Financial Services: Education

(asked on 15th May 2018) - View Source

Question to the HM Treasury:

To ask Mr Chancellor of the Exchequer, what plans the Government has to improve access to financial education.


Answered by
John Glen Portrait
John Glen
Shadow Paymaster General
This question was answered on 23rd May 2018

Government policy on financial education and capability focuses on ensuring that people have the confidence and skills they need to successfully engage with their finances. To this end the Government established the Money Advice Service (MAS), which provides free-to-use financial guidance and coordinates the UK’s Financial Capability Strategy. This is a 10-year strategy which aims to gather evidence and support financial education and capability initiatives that are proven to work.

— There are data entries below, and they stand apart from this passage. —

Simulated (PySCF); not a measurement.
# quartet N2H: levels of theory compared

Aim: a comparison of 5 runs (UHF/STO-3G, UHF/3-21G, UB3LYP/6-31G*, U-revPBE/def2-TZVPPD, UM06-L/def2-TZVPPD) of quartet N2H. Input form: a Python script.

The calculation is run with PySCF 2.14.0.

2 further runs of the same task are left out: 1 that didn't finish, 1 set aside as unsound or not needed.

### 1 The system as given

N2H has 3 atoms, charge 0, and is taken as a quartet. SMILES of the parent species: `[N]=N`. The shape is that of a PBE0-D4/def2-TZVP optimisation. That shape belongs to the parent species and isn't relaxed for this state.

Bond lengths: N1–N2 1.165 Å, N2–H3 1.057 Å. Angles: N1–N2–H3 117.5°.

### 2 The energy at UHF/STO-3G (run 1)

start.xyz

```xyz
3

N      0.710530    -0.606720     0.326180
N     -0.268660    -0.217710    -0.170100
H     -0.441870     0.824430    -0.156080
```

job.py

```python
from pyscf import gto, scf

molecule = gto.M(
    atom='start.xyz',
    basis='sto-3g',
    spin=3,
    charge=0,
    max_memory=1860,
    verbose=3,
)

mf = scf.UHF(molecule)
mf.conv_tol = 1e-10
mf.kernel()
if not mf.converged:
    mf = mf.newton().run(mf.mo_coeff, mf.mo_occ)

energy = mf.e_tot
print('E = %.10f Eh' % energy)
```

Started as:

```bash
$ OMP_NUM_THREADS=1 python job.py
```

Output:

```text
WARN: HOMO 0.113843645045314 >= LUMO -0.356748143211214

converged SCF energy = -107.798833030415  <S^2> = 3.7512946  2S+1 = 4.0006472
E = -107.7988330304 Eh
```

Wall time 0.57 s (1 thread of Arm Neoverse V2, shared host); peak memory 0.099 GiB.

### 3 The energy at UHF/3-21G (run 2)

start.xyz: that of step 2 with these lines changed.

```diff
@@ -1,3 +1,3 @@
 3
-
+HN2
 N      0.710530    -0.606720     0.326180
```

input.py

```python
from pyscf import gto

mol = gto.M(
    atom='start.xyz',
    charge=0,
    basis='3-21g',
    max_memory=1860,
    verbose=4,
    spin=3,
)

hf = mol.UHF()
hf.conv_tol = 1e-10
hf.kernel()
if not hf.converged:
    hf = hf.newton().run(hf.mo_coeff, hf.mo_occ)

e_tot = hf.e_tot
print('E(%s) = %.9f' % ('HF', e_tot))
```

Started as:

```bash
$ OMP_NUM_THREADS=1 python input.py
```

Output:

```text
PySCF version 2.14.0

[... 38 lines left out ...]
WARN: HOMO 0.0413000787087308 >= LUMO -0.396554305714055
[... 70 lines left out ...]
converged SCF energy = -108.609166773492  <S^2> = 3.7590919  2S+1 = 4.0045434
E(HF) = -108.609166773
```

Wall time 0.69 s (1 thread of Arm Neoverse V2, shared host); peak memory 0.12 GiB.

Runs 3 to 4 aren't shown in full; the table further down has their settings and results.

Moving forward, the Government has legislated to merge the functions of MAS with those of The Pensions Advisory Service (TPAS) and Pension Wise, to create a Single Financial Guidance Body, which will simplify the existing public financial guidance landscape. The Government’s commitment to improve people’s financial capability and the provision of financial education is reflected in the new body’s strategic function to develop and coordinate a national strategy which will build on and further progress MAS’s work on financial capability.

It is also particularly important that children and young people receive financial education to help them shape their financial habits later in life. This is why financial literacy was made statutory within the national curriculum in England in 2014, as part of the curriculum for citizenship education for 11-16 year olds.